What’s this – 2 blog posts in 2 weeks? That’s almost unheard of round here! You would think I have excess time on my hands. Actually, that’s quite far from the case, in fact things are more hectic than ever! I’ve recently taken on a new role at work which I’m delighted about and we’re focusing more and more time on wedding planning! In among all that, we have a house to fill with furniture to make it look less like a shell… Quite a task when you only started with 2 side tables and a temperamental floor lamp! The good news is that things are coming along and this past week we finally managed to MAKE and INSTALL a headboard for our bed!

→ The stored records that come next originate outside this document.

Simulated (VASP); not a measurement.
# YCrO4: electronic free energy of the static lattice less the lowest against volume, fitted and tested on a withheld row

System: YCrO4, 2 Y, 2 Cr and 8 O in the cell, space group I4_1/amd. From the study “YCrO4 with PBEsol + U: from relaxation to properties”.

I’d like to just take a minute to talk about the bed. This bed is my most favourite purchase for the house. It is the most comfortable thing I’ve ever had the pleasure of flopping my body onto. You don’t appreciate how important a bed really until you have a crap one. In our old house the bed and mattress were brand new but SO uncomfortable to me. The mattress gave me such a sore back on it’s own that we had to invest in a memory foam topper just so I could get some sleep. When we were choosing our bed I was basically prepared to throw ALL THE MONEY at it because it was so important to me. We tried many, many shops and finally settled on this dream king size divan & mattress set. I won’t mention where it’s from as the service I had from the shop was pretty terrible but even that doesn’t dampen my love for this bed. ANYWAY, when we bought the bed we decided to pass on the headboards they had available in the shop because there was no way I was spending another £250 on a piece of covered MDF – thank you very much! We decided we could at least try to make one for a fraction of that cost and I think it turned out pretty well.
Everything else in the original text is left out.